A Bitter Harvest: How Government, ASR, and Farmers Together Drove Sugar to the Edge
Decades of mismanagement, political excuses, and corporate bullying have left Belize’s sugar industry teetering on collapse—while families brace for more pain.
📰 HEADLINE:
By: Omar Silva I Editor/Publisher
National Perspective Bz | Special Report
Belize City: Thursday 3rd July 2025
Orange Walk – The sugar belt is in crisis. But not because of one blockade, one lawsuit, or one bad crop. This is the inevitable consequence of years of mismanagement, greed, and failed leadership by every stakeholder in the industry.
This week, all four cane farmer associations did something unprecedented: they came together. They issued a joint declaration of crisis, admitting that unless prices go up, many cane farmers simply will not survive.
They proposed:
- A price increase for molasses sold to distillers.

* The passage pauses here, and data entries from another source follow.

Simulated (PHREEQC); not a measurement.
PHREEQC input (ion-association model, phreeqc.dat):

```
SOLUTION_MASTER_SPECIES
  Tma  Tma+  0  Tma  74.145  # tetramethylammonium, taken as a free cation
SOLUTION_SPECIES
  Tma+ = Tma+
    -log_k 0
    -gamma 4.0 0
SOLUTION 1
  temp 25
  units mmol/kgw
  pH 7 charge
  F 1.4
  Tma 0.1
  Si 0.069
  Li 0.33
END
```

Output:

- A hike in domestic sugar prices.
- An increase in the price paid for electricity generated from bagasse.
Minister of Agriculture Jose Abelardo Mai—the same minister who oversaw this mess before the elections—offered half-support. He agreed to higher molasses and sugar prices but balked at the idea of raising electricity prices:
“We cannot continue like that…But raising the price of energy would put a direct cost on the consumers, and I don’t think we are prepared to do that.”
Mai’s remarks were the clearest sign yet that the government is trapped between trying to placate voters and pretending to care about farmers. But this is the same government that:
- Appointed Senator Hector Guerra—who now represents ASR/BSI in a lawsuit against the farmers.
- Took over the sugar portfolio in the Prime Minister’s Office, only to pass the buck to a Minister of State.
- Presided over a $31 million loss to farmers this year alone.
While Mai issues statements about the “morality of cheap rum,” families in the North are watching their livelihoods disintegrate.
A Rotten Bargain
For years, ASR/BSI has extracted maximum profits while pushing farmers to the edge. Instead of sharing risk, they have shown no hesitation to sue those same farmers—and by extension, the taxpayers who may end up footing the bill for ASR’s losses.
At the same time, many farmers have continued to cling to a monoculture that leaves them vulnerable to every pest, every flood, and every price drop.
A Prime Minister’s Legacy of Contradictions
John Briceño campaigned as the son of the North. He promised to uplift cane farmers and modernize the industry. But after the elections, he turned sugar into a political football:
- First, removing Mai to take the Ministry himself.
- Then quietly delegating it to Osmond Martinez.
- Then staying silent while ASR’s lawyers threatened farmers in court.
How can Briceño claim to be the champion of the North when his government’s policies, or lack thereof, have left farmers to face lawsuits, infestations, and bankruptcy?
The Cost of Doing Nothing
The truth is stark: Belize now has the cheapest sugar in the region, sold below production cost. Farmers are subsidizing every Belizean who buys sugar, while their own children face hunger.
And when they finally stand together to ask for relief, they are met with:
- Empty assurances.
- Moral lectures about rum.
- And a government more worried about the politics of pricing than the survival of a 100-year-old industry.
A Reckoning Is Coming
If no one acts decisively—if ASR continues to bully, if the government continues to waffle, and if farmers fail to innovate—this industry will collapse.
And when that happens, no price hike, no lawsuit settlement, and no election promise will bring it back.
Final Word
It is time to stop pretending this is someone else’s fault. The sugar crisis is a self-inflicted wound, shared by every player—corporate, political, and agricultural.
And the longer they bicker over blame, the faster the rot spreads.